In the ASPEN project we have been exploring an approach that seeks to separate logical dataflow from most of the algorithmic logic -- using a declarative, SQL-like (but iterative and incremental) programming model to capture the dataflow, data transformation, and state management needed by an application, combined with small bits of procedural code to handle complex logic. Our platform provides distributed query optimization that takes runtime conditions into account, while also supporting a range of learning, prediction, and connection-finding algorithms. In this talk I will describe our basic ASPEN prototype including cluster and sensor subsystems, and provide an overview of how we address issues of query optimization, distributed query execution, and incremental recomputation.

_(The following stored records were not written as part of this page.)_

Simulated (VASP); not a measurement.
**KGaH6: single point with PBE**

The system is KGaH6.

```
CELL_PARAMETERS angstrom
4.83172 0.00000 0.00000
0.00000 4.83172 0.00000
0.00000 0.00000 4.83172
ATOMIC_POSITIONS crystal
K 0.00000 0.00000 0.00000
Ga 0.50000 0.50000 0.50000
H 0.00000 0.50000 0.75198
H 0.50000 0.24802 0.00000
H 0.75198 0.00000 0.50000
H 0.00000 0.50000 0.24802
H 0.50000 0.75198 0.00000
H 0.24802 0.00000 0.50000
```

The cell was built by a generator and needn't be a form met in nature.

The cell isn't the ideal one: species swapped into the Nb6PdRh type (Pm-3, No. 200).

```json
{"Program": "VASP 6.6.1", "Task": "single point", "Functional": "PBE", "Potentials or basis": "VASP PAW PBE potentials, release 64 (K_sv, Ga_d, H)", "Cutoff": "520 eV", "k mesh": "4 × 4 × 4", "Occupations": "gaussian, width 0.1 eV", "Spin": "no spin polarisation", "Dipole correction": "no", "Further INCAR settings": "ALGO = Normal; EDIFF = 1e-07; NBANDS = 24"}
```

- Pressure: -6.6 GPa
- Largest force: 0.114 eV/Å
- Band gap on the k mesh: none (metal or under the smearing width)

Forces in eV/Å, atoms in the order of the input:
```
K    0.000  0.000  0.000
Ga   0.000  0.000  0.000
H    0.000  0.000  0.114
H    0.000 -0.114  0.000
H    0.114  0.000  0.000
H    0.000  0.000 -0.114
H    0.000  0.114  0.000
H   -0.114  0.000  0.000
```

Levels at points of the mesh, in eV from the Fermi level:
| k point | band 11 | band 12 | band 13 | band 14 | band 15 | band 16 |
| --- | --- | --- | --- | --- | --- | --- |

Work done jointly with Mengmeng Liu, Svilen Mihaylov, Boon Thau Loo, and Sudipto Guha

Zachary Ives is an Associate Professor and the Markowitz Faculty Fellow at the University of Pennsylvania. His research interests include data integration and sharing, "big data", sensor networks, and data provenance and authoritativeness. He is a recipient of the NSF CAREER award, and an alumnus of the DARPA Computer Science Study Panel and Information Science and Technology advisory panel. He has also been awarded the Christian R. and Mary F. Lindback Foundation Award for Distinguished Teaching. He serves as the undergraduate curriculum chair for Penn's Singh Program in Market and Social Systems Engineering. He is a co-author of the textbook Principles of Data Integration.